Without a JIT, you might have to optimize your bytecodes for a particular platform. Optimizing the bytecode for one platform can conceivably make that code run slower on another platform (though a speedup is usually reflected to some extent on all platforms). A JIT compiler can theoretically optimize the same code differently for different underlying CPUs, thus getting the best of all worlds.

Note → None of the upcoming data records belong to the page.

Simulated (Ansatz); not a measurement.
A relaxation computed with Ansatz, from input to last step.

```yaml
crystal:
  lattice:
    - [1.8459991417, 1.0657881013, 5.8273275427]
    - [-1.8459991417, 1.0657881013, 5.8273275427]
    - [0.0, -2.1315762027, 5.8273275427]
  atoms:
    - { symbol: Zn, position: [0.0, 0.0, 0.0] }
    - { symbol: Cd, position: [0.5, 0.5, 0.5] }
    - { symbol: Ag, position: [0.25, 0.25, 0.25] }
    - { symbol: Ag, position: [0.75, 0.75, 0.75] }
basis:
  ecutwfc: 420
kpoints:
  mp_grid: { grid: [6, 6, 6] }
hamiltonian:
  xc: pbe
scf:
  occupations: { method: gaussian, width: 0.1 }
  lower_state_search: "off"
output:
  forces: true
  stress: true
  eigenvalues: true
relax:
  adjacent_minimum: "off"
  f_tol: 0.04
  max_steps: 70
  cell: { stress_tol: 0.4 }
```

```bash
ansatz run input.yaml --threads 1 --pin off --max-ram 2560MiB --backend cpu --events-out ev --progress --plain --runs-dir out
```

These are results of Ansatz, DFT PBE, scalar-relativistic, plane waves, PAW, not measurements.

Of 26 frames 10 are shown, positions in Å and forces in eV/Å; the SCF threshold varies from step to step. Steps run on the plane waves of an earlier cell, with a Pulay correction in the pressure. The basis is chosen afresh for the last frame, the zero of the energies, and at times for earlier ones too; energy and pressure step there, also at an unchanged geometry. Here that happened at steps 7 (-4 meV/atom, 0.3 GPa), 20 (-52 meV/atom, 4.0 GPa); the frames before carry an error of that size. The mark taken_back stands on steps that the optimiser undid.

In his tests,^[4] Mark Roulo found that a good JIT speeded up the overhead of method calls from a best of 280 CPU clock cycles in the fastest non-JIT VM to just 2 clock cycles in the JIT VM. In a direct comparison of method call times for this JIT VM compared to a compiled C++ program, the Java method call time was found to be just one clock cycle slower than C++: fast enough for almost any application. However, object creation is not speeded up by anywhere near this amount, which means that with a JIT VM, object creation is relatively more expensive (and consequently more important when tuning) than with a non-JIT VM.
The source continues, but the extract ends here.